Market News
Treasury Yields Drop to Lowest Level in Two Months Before Powell Speaks - BLOOMBERG
(Bloomberg) -- Treasuries fell on Tuesday after a report on US job openings failed to provide justification for a Federal Reserve interest-rate cut as soon as next month.
Bonds slipped across maturities with yields trading close to session highs late in New York. Shorter-dated tenors, those more sensitive to Fed policy shifts, rose the most. The two-year note’s yield was up about six basis points to 3.78% — rebounding from below 3.70% earlier in the session — following JOLTS data that showed a steep increase in openings, a sign of strength in the labor market.

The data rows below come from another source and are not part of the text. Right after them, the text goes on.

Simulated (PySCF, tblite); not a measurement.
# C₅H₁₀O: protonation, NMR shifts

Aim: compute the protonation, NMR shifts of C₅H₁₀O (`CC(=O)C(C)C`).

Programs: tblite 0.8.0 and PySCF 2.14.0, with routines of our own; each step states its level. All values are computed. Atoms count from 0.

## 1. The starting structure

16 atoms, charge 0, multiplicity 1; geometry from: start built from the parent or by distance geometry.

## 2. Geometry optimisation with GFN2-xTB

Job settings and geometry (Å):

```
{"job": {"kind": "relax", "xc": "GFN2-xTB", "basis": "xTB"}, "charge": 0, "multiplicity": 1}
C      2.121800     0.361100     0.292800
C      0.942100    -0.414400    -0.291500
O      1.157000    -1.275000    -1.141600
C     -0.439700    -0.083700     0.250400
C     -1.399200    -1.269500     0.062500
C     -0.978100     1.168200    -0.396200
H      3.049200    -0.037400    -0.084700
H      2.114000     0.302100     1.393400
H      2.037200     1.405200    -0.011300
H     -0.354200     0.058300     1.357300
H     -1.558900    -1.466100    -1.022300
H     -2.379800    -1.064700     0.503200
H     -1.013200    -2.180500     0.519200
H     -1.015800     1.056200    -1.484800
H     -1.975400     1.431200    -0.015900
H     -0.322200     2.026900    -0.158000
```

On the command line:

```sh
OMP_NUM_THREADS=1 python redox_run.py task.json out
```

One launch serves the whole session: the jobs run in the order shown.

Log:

The market had been rallying in anticipation that three reports on the employment picture would spur Fed rate cuts. Traders saw a remote chance of the first of those coming in July if the reports showed weakness in the labor market. Fed Chair Jerome Powell, speaking at a global monetary policy event in Sintra, Portugal, declined to rule out a July cut.
“It seems as if the market has bypassed the data-dependency” of Powell “and focused more on the much stronger May JOLTs data,” said John Brady, managing director at RJ O’Brien.
Momentum has been building in favor of earlier Fed rate cuts despite expectations that tariffs introduced by the US administration this year will contribute to faster inflation. President Donald Trump on Tuesday said he’s not considering delaying the July 9 deadline for those levies.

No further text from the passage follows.